In terms of remote controls this is a game changer. Based on the response to CES it appears the market is doing the same.
Bluetooth LE on the Threshold
Bluegiga makes Bluetooth modules. These are small PCBs with embedded Bluetooth chips. Their market is directed too small to moderate volumes, up to 100,000 units, where the company with the application does not have the expertise to do the application development and the experience with Bluetooth technology. They just want to use what Bluetooth offers.
Their focus is now on Bluetooth LE. They gauge the response to this by the number of inbound requests. In the last 2 months this has sky rocketed. The initial applications will be fitness and sports oriented. ANT + is dead. We saw in another booth a Polar sensor which uses regular Bluetooth and was told the Bluetooth LE is on the way. The leading chip companies are CSR and TI.
Some of the applications being discussed are to self-power the chips based on motion – such as the strike of a golf club would use the energy of the strike. Others use it to embed in devices such as a football to log the inflight profile. Basically any normal object is subject to having Bluetooth LE embedded.

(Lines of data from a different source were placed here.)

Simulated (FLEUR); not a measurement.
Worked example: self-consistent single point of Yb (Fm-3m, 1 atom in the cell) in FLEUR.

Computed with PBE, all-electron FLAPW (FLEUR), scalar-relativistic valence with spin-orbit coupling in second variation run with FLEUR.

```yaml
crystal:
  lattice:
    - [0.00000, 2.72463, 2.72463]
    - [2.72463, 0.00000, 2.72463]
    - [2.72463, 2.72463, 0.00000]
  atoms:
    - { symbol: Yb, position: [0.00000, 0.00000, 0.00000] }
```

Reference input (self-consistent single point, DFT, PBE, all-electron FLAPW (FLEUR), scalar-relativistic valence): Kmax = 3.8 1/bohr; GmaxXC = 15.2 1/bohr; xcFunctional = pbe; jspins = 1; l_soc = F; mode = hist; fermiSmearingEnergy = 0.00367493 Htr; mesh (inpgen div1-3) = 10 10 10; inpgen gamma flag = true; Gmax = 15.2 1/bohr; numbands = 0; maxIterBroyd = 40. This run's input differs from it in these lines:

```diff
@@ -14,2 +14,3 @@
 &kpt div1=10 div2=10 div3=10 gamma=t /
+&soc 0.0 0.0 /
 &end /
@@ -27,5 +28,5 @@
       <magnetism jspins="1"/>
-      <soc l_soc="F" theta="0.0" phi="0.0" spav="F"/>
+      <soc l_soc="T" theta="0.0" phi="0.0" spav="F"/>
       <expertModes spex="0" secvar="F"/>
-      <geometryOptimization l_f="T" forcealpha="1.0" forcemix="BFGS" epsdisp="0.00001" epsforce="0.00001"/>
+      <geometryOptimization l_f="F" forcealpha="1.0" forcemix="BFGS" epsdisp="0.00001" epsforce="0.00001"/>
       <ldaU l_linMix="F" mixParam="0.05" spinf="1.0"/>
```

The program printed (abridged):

When asked about the “bag of modules” scenario, that is, one could go buy a bag of modules and place them around the home Bluegiga felt that a target, at retail, could be achieved in a few years of $2.95 each. Thus, a bag of 10 modules would be $29.95. This could enable home automation and location services in the home including keeping track of objects.
JPL Talks A-GPS
JPL has created a worldwide differential GPS system. This supports many missions, most of which are government related but it offers capabilities to the commercial sector. As they said, everything is real time. For $100k a year a chip or device company can subscribe to the service. This gives rise to the notion of A-GPS seen on many chips or phones. The focus in most cases is TTFF reduction. This relates to user experience and power consumption. One aspect of A-GPS is that they provide to the device the locations of the satellites in the sky before the FF. This enables much faster TTFF, on the order of 10 sec. When asked if the industry is demanding greater accuracy using their tools the response was no – it is TTFF reduction. From a consumer experience and power reduction standpoint this is understandable.
DxO Talks Camera Imaging
DxO technology is in 40m camera phones and rising to 100m. This is IP which spans the integrated design of the camera from the sensor module to its processing to output as JPEG. There market premise is that the challenges of cell phone cameras demand a system level approach in going from photons to JPEG. Their technology can get incorporated into the camera imaging as RTL. Even though they can support upper levels of the imaging stack, such as face detection, the core expertise is in the imaging and processing of the image.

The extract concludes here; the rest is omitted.